5:14 AM - 20 Apr 2014
 
...and now Anthony @ YouGov has put up the Survation poll...

The second poll for Survation has topline figures of:-


YES 38%(+1), NO 46%(-1). Without don’t knows the YES vote is at 45%.

This is a slight move towards YES since Survation’s previous poll a week and a half ago, but looking more widely it’s more of a “no change” poll, Survation also showed YES on 45% in March and February.
 
Good, I want a no vote! but there is a lot of time to go till the actual vote.
Oh, come on...you've been reading/posting about polling long enough not to fall into that trap, haven't you?

This from YG might help....

ICM in the Scotland on Sunday have figures of YES 34%(-5), NO 46%(+4). This looks like a sudden big shift to NO, but I suspect a lot of that is a reversion to the mean. ICM’s last Scottish poll was the one showing the NO lead shrinking to just 3 points… I suspect that one was just a bit of an outlier and this is a return to normality.

and then, for good measure....

My view is that the best way of seeing what is happening is still the rather laborious and imprecise process of looking at trends in individual pollsters:

Taking them one at a time, and excluding don’t knows so they are comparable,

ICM
had YES on 40% last September, then 46% in January, then 43% in February, 46% in March, 48% in April… now 43%. ICM have been more erratic than other companies (and have messed about with their methods more) so it’s quite difficult to differentiate trend from volatility or method change.

Ipsos MORI we had YES on 34% last September, 37% in December, 36% in February. We haven’t had anything since.

Survation we had YES on 38% in January, then after a methodological change they’ve been steady showing YES on a consistent 44% or 45%.

TNS-BMRB had YES on 36% in October, 38% in November, 40% in December & January, 41% in Feb, 40% in March, 41% in April, 42% now.

YouGov appears to show a similar steady but slow trend – 38% in September, 39% in Dec/ Jan, 40% in February, 42% in March and April.

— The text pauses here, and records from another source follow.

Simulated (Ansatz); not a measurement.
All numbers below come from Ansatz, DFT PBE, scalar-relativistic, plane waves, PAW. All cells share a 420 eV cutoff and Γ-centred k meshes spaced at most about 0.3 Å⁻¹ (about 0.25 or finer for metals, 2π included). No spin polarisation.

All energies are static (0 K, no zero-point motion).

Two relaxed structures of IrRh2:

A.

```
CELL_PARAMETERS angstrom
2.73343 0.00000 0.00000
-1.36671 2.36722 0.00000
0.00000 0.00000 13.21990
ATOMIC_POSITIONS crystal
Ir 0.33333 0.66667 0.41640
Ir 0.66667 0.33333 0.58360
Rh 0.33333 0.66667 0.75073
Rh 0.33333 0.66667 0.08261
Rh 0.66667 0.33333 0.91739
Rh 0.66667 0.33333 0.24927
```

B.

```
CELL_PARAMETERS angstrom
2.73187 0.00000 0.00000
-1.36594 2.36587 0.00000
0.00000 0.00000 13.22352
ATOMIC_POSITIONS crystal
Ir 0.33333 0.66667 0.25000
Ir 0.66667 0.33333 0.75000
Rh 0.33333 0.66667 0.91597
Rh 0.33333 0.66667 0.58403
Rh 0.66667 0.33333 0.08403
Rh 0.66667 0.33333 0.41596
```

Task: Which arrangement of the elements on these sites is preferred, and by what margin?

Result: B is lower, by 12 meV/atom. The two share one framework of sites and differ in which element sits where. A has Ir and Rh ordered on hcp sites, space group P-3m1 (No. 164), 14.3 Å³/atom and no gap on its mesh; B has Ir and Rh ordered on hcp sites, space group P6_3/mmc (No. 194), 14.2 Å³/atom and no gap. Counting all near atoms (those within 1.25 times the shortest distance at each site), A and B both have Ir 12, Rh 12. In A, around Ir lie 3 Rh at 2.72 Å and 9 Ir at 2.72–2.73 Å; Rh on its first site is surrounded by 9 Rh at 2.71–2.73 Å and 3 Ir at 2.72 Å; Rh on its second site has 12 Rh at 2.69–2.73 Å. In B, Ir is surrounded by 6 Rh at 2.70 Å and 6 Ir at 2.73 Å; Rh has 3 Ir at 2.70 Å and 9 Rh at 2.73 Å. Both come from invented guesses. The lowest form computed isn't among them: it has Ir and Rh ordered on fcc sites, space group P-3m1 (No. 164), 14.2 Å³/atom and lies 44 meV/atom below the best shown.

Panelbase have consistently shown better scores for YES 44% in September, 45% in October and November, 43% and 44% in February. 47% in polls in March and April, 46% today.

My perception is still that there was a tightening in the polls at the tail end of last year after the white paper, and a very slow trend towards YES since then. The trend may well have slowed or stopped completely in recent weeks, but the single ICM poll or the normal variation in Panelbase is not enough to conclude it has reversed.